While this propaganda style sounds innocent, there may be hidden purposes to let people forget about the real issues and believe that everything is just fine. One other subtopic of propaganda in Cross’ article is called “plain-folks appeal”. Some propagandists use plain folks appeal to pretend they are one of the family members or one member of a group. Cross thinks that with that strategy, they try to seem like they are standing for their people’s rights or goodness, and they hope to get attention and respect for being one of them.
For example, while a businessman goes to dinner with his workers, he tries to show that he shares the same condition with his workers. Against that propaganda, Cross’ advise is to ask what the propagandist’s place in their lives, really. The propagandists also use people’s natural habits with “bandwagon” tactic, Cross says. Bandwagon appeal encourages people to support a group or idea because others do. Nobody wants to be alone, so this is the understanding of belonging to a herd. “Argumentum ad populum” is another subtopic of Cross’ article that means “stroking”.
Stroking is a way of flattering people with fancy words. On the other hand, Cross briefs the main purpose of this tactic that is to make people believe that they are the best so that propagandists can move on the next level for their own benefits. The tactics bandwagon and stroking of propaganda were very popular during World War II (1939-1945). Some governments used those tactics to encourage people to join the army, some to convince their soldiers to fight, and some to get people’s support for their war in any way. One of those governments was USA.
They sometimes used tactics of propaganda to encourage women to help their government by working in male jobs, mostly heavy ones while men were away from home for the war. In 1942, American women first met “Rosie the Riveter” with a song written by Redd Evans and John Jacob Loeb. The song became very popular with a lot of artists but the most popular one was Kay Kyser who was the leader of a big band. The song’s main character Rosie was a woman who is a tireless assembly line worker and the lyrics is “All the day long, whether rain or shine, she’s part of the assembly line.
She’s making history, working for victory, Rosie the Riveter”. Rosie’s representative in real life was mostly Rose Will Monroe who was born in Kentucky, in 1920. She worked at Aircraft factory to help building bombers for the U. S. Army Air Forces. With this fitting image of Rosie the Riveter, Monroe was asked to be a film star to encourage women to work for their country’s war effort. Her posters and films were everywhere in 1940s of USA. During 1931 and 1941, the original Rosie was actually Shirley Karp Dick but she was not popular as she was in the end of World War II.

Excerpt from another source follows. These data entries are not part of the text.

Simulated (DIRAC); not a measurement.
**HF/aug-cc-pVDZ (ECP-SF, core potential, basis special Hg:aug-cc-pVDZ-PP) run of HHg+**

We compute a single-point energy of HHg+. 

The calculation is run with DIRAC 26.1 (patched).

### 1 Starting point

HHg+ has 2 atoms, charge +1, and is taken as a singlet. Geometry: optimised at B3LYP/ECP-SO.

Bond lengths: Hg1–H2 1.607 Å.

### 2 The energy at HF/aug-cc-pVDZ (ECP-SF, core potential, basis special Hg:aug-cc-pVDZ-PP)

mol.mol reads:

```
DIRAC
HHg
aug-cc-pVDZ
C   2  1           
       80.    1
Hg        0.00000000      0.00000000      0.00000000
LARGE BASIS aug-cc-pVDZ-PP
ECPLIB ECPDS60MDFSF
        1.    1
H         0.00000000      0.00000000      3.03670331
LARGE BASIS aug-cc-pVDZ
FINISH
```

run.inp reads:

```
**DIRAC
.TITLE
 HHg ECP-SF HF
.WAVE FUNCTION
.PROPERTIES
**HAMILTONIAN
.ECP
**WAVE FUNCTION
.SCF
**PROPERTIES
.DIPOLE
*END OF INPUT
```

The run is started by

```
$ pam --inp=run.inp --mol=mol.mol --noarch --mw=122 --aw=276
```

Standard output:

In the song’s lyrics, it is obvious to recognize flattering sayings such as “making history” and “working for victory”. Those sayings are good examples of stroking because propagandists wanted women to believe that their country cannot defeat their enemies without women’s help. The aim of that propaganda was to encourage women for heavy “male jobs” but most of women preferred to work in different sectors of economy. With the help of that propaganda, the number of working women rapidly increased to 20 million between 1940 and 1944.
The increase was more than half of women who were working already. African American women was a big part of those women who most affected by the need of women workers. Maybe this propaganda did not aim its other consequences but the diversity between whites and blacks strongly recognized during that time and the process of equality in social life started because everybody were together for their country. Bandwagon was another aim of that propaganda. By using the posters of Rosie the Riveter, many women were quickly convinced that they had a duty to enter those works.
In that patriotic movement all over the country, women mostly wanted to be the part of that movement because they would not want to be called as a “traitor” or something indirect. Although women were in harder conditions than men, they did not quit. For example, the weekly payments of women were less than men’s. While men were paid $54. 65, women were paid about $50. After the war, USA continued using that propaganda because it was very successful. There was a documentary film named “The Life and Times of Rosie the Riveter” in 1981 to keep the memory of “Rosie” fresh.
Many computer games, films and companies referred to this American icon to keep people’s interest. For instance, Hollywood actress Jane Withers were playing in a commercial TV series called “Comet” as “Josephine the Plumber”. The commercial started in the 1960s and end in 1970s. It was popular because the character was representing “Rosie”. Propaganda was very popular in the history, and it is still very popular. From media to politics, it is not avoidable to run into some tactics of propaganda in every economic business and political party. Every one or group has their own basics of propaganda.
The way of protecting yourself from the bad results of propaganda is asking questions and not believing whatever said. People may have different ideas and the acts of war are good example of that difference, sadly. While being respectful to other people’s ideas, you must be able to create your own perspective and believe it. You do not have to always have different or opposite ideas because your ideas can be also same as propagandists’. The fact that if you have no idea about what is going on, it becomes easier to be puppets of propagandists.